The agency also charged her with using the false data to construct statements used for the Securities and Exchange Commission and other regulators trying to review the firm’s business records.

The SEC complaint says that, after her promotion to controller in 1998, Cotellessa-Pitz followed instructions from Madoff and the firm’s director of operations, David Bonventre, to falsely account for the transfer of hundreds of millions of dollars in investor funds from client accounts into operating accounts, labeling them as adjustments to certain securities positions on Madoff Securities’ stock record.

The complaint also alleges that she then took these false data and used it to calculate and overstate the trading income purportedly generated by Madoff’s market-making and proprietary trading operations. Cotellessa-Pitz included these bogus figures on Madoff Securities financial statements, which she then filed with the SEC and other regulators.

Cotellessa-Pitz and other Madoff personnel then falsified documents provided to regulators to obscure the firm’s advisory operations and the transfer of investor funds to the operating bank accounts.

George S. Canellos, director of the SEC’s New York regional office, said in a statement, “To keep his massive fraud alive, Madoff had to hide as many facts about his advisory operations as possible. Cotellessa-Pitz along with other senior BMIS personnel played a critical role in this effort by creating false documents to deceive federal and state regulators.”

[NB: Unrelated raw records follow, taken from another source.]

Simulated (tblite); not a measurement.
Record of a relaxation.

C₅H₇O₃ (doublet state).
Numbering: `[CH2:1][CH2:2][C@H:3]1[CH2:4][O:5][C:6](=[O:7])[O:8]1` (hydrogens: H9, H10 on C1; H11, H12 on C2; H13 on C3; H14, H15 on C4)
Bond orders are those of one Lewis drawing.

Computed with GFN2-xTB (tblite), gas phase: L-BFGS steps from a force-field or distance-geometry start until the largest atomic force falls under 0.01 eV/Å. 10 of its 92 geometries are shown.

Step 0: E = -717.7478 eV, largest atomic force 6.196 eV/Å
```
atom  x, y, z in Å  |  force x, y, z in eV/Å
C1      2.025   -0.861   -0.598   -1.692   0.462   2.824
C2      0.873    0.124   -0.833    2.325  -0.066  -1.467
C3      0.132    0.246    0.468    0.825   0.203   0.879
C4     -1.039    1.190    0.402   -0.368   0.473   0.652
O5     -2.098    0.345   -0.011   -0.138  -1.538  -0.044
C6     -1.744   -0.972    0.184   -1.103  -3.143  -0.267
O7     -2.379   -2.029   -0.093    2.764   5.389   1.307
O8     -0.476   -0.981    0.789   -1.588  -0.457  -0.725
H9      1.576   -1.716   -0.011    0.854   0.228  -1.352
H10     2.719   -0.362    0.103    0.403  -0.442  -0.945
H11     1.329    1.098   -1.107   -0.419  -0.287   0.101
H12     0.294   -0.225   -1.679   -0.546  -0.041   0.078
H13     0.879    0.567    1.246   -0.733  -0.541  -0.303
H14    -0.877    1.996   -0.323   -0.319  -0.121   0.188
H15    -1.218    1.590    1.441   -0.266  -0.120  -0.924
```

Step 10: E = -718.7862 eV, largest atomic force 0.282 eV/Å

The U.S. Attorney’s Office for the Southern District of New York also announced Monday parallel criminal charges against Cotellessa-Pitz, who has pleaded guilty and also consented to the entry of a partial judgment in the SEC’s civil case against her.

Subject to court approval, the proposed partial judgment will impose a permanent injunction against Cotellessa-Pitz and require her to disgorge ill-gotten gains and pay a fine in an amount to be determined by the court at a later date.